Brands on Knotice for Complete Customer Profiles

Creating coordinated brand experiences that extend across digital channels and device types can help companies better engage customers through consistency, helpfulness and value, according to Patti Renner, director of marketing at Knotice whose company recently announced an expanded relationship with Fender Musical Instruments. 

Fender is using the Knotice platform to unite its campaign data and customer information. This relationship will allow Fender to inform highly tailored content across email, mobile, display, SMS and on their website. They will also be able to have a complete view of the customer across device types. Below, Renner offers an in-depth explanation of why this is important for all brands and the challenges that businesses face when creating complete customer profiles on their own.

How can unifying data and getting a complete customer profile help in a brand's marketing efforts?

Patti Renner: Today's customers are always connected, always looking for information and messages on whatever screen is handy at the moment. They could be browsing your site on an iPad, looking up information about your product on their mobile device or making a purchase on their PC. It doesn't matter where they are or what device they're using - they simply expect a consistent, relevant, enjoyable experience across channels. Connecting the channels across device types requires data management where the customer preferences and activity is stored within individual data profiles that can be automatically updated and appended as things happen.  

Unfortunately, some marketers don't think in terms of providing a cohesive consumer experience regardless of devices they use. They view each consumer by channel, focusing on their email audience as separate from their website visitors, separate from their online display views. 

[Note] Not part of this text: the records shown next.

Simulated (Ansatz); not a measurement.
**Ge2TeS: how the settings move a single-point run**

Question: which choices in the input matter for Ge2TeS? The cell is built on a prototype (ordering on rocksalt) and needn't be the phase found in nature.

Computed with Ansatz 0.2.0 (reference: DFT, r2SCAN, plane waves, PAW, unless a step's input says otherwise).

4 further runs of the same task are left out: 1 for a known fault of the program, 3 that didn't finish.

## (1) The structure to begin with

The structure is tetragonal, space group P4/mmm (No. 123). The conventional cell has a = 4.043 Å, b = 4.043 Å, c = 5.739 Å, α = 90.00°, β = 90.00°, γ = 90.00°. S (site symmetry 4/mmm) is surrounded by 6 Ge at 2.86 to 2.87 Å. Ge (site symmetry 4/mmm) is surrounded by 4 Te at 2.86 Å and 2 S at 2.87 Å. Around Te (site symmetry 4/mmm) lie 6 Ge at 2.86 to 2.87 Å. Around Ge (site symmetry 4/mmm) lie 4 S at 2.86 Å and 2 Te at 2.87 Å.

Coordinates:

Having all their data unified within a universal profile management system,  brands have the ability to connect the digital dots with each consumer, allowing them to provide a truly useful, relevant experience to each person as individuals. Here's how a profile-based data management works. Let's use Joe as an example. With proper data management, the brand knows Joe has opened their last 3 emails on a tablet, searched for the address of their nearest retail location on his iPhone, saw 4 ads for a blue sweater, then clicked on the sweater section of their website from his PC. Now, that brand can send Joe tablet-optimized emails, let him know when his favorite sweaters go on sale, and serve him with the content that interests him. The ability to cater to the interests of the custom based on available first-party data makes the brand experience better for Joe since he gets what he wants faster, and it also provides increase efficiency and a higher likelihood of conversion for the brand. Unifying your data makes this possible. Instead of pushing random offers to Joe, they're now able to serve him with the information and products that best suit his needs. 

What challenges are there for a company to try and do this on its own?

In most organizations, customer data lives siloed in separate systems or it's difficult to access due to internal departmental hurdles. Trying to integrate customer data into a single system with just your IT team can be a real challenge as important data can fall through the cracks (or not integrate properly) when attempting to combine into a single system. If a company is able to get all its data into one place, it then faces the challenge of being able to create those unique customer profiles to wrap all that data around, with automation in place so the data profiles update and append as new information is received. On top of this is usability and actionability of the data so you can use it to inform content going out (so Joe sees sweaters and Mary sees the item she left in the shopping cart last week). You also want to be able to inform advanced analytics, so you send and spend smarter. There also is the issue of having a storage environment large enough for you to collect and quickly access all the information you're taking it. 

Working with a data management partner takes the stress of the organization by seamlessly uniting all that data, storing it safely in a powerful Big Data profile-based environment, which can then be easily used to inform messaging, content and analytics.  For instance, our system has email, website, SMS and display options already built into the platform seamlessly. Everything can be simultaneously fueled by the same data environment, which makes response and relevance faster and simpler compared to pieced-together DIY integrations. We also offer analytics dashboards so you can better monitor what's going on and make adjustments to help shorten the sales cycle. While you might be able to integrate a few points on your own, your time and money may be better spent working with a professional data management platform provider to get there faster.